Extracting Relevant Journal Articles from E-mail Alerts

About three years ago I set up a number of e-mail alert subscriptions to Taylor and Francis online. These were for a range of titles in education, and I was interested in new publications on doctoral education. Chances are you do the same, with your own criteria.

For a while, this strategy worked quite well. When I was working through my Masters in Higher Education Practice, I set aside time each week to go through the alerts (normally numbering >30 e-mail messages), which were automatically sent to a specific folder in Microsoft Outlook. All was well.

Until recently. I scrolled down through my folders, and thought ‘I really must check the journal alerts. I’ll bet there are some things in there to follow up on.’ There was. Over 550 messages(!) To give you an idea of how long this would take to wade through, it used to take me about 10-15 minutes a week to work through the alerts manually as there were often false positives and some cross-posting alerts. Scale that up and we’re talking four and a half hours of trawling through e-mail alerts. There are ways of speeding this up, of course, using Outlook’s search and filter options, and working through each message in turn. The problem with this was that I couldn’t easily export the titles and URLs from the messages into a single file.
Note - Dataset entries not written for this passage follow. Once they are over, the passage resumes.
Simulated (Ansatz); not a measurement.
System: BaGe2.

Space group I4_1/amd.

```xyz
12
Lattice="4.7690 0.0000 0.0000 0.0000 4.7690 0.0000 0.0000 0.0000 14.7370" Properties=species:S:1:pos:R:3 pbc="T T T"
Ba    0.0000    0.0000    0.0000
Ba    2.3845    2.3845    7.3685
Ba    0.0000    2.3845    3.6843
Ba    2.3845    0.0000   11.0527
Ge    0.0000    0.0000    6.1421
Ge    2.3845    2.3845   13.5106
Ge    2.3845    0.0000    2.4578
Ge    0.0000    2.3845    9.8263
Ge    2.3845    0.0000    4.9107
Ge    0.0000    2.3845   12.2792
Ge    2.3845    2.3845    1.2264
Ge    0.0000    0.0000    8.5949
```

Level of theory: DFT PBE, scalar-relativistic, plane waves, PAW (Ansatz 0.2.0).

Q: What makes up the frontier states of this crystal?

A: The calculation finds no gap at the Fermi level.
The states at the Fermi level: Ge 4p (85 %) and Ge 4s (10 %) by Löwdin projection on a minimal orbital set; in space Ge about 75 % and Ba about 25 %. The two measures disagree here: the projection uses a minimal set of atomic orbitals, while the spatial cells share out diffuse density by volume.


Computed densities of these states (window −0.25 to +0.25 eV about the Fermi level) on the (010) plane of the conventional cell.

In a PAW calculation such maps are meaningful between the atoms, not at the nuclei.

So, I decided to set myself a challenge using Python, which is a pretty intuitive and very flexible programming language. There are various ways of extracting text direct from Outlook messages (.msg format), so if you are more confident with Python, then check out Matt Walker’s msg-extractor on GitHub. If you are pretty much a novice (like me) then some scripts to read and write plain text, which I learnt thanks to the wonderful David King at the Open University in Milton Keynes, might be of use. All errors are my own. Comments welcome.

A few words of warning. These scripts work fairly well on alert messages from Taylor and Francis, and they were customised for that format of e-mail message. If you are using a different alert service, you may need to think about where the relevant terms are located, and whether or not you are likely to capture the URLs if they are on a different line.